Skip navigation

Conference Abstract: Assessing the Energy and Environmental Implications Due to the Emergence of Autonomous Vehicles

This is the abstract submitted for a presentation given at the International Symposium on Multimodal Transportation (ISMT), held December 6-7 2019 at the National University of Singapore.  The presentation was given by Zimo Zhang, based on his work on the CCAT project Behavioral Intention to Ride in an Autonomous Vehicle and Implications on Mode Choice Decisions, Energy Use, and Emissions.

Autonomous vehicles (AV) hold promise for the future of transportation with numerous benefits.  In addition to increased safety, driving experience, and traffic efficiency, AVs are also expected to impact greenhouse gas emissions, air quality and energy use.  Benefited from the advanced automation equipment and system-level assignment strategy, AVs offer unprecedented opportunities to smarter driving.  A large number of studies have already been done in terms of estimating AV's impact on mobility by conducting city level simulation.  However, studies evaluating the environmental impact of AVs and shared AVs (SAVs), which is considered to be an important benefit that AV might bring, based on macro-simulation have been scarce.  The objective of this study is twofold.  First, it is trying to fill the gap by designing a framework to estimate the environmental impact of AVs at a city-level simulation area using agent-based model (ABM). The proposed model could compare the environmental performance of AVs with that of traditional vehicles by designing different scenarios.  Second, it showcases the proposed framework using the case study of the Indianapolis metropolitan area.  An analysis has been done to estimate whether AVs could reduce greenhouse gas and air pollutant emissions and contribute to environmental improvement.

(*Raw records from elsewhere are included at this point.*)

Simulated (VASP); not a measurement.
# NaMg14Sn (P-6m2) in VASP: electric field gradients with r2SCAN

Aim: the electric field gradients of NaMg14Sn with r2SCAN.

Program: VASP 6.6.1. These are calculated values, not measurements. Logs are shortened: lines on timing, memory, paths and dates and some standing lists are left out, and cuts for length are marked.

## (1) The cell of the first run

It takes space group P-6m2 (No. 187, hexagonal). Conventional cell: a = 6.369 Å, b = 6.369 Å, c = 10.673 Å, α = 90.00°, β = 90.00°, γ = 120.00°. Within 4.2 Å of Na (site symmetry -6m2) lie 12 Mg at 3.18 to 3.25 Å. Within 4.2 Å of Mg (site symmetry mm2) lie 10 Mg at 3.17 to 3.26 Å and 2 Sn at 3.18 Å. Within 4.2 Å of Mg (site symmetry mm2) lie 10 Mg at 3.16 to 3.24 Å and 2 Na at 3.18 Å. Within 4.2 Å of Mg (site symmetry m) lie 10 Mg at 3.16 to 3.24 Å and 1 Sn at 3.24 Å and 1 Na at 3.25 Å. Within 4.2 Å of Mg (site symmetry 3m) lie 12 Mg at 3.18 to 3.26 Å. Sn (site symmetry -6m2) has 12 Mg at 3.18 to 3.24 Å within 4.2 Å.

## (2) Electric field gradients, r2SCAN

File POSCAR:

To achieve the research objectives, each individual's (individual is defined as a SAV) status is tracked during the simulation period and an overview for the whole fleet is generated.  Note that both individualized information and overall performance are of interest.  Different from traditional top-down simulation approaches, ABM is set up starting with agents (individuals in the system) and their interaction rules.  Complex systems such as urban AV systems have numerous decision makers (AV, passengers) behaving separately on the basis of different strategies (route searching, vehicle assignment, etc.). ABM approach enables setting specific behavior rules for each agent and as such, ABM is appropriate modeling technique to explore urban AV systems.

The proposed simulation model operates by generating personal-trips in each traffic analysis zone (TAZ) throughout the real road network across Indianapolis metropolitan area during the morning commuting period.  The network and traffic TAZ data for Indianapolis metropolitan area was collected from United States Census Bureau website.  Commuting origin-destination (OD) matrix data was collected from the Census Transportation Planning Products Program (CTPP) website. The model framework was built on two important agents (passengers and SAVs), and the simulation steps were grouped into three steps: 1) generating demand; 2) dispatching SAVs; and 3) monitoring fleet performance.  Different scenarios have been designed to test the impact of fleet size and fleet composition on greenhouse gas emissions, air pollutants, and energy consumption.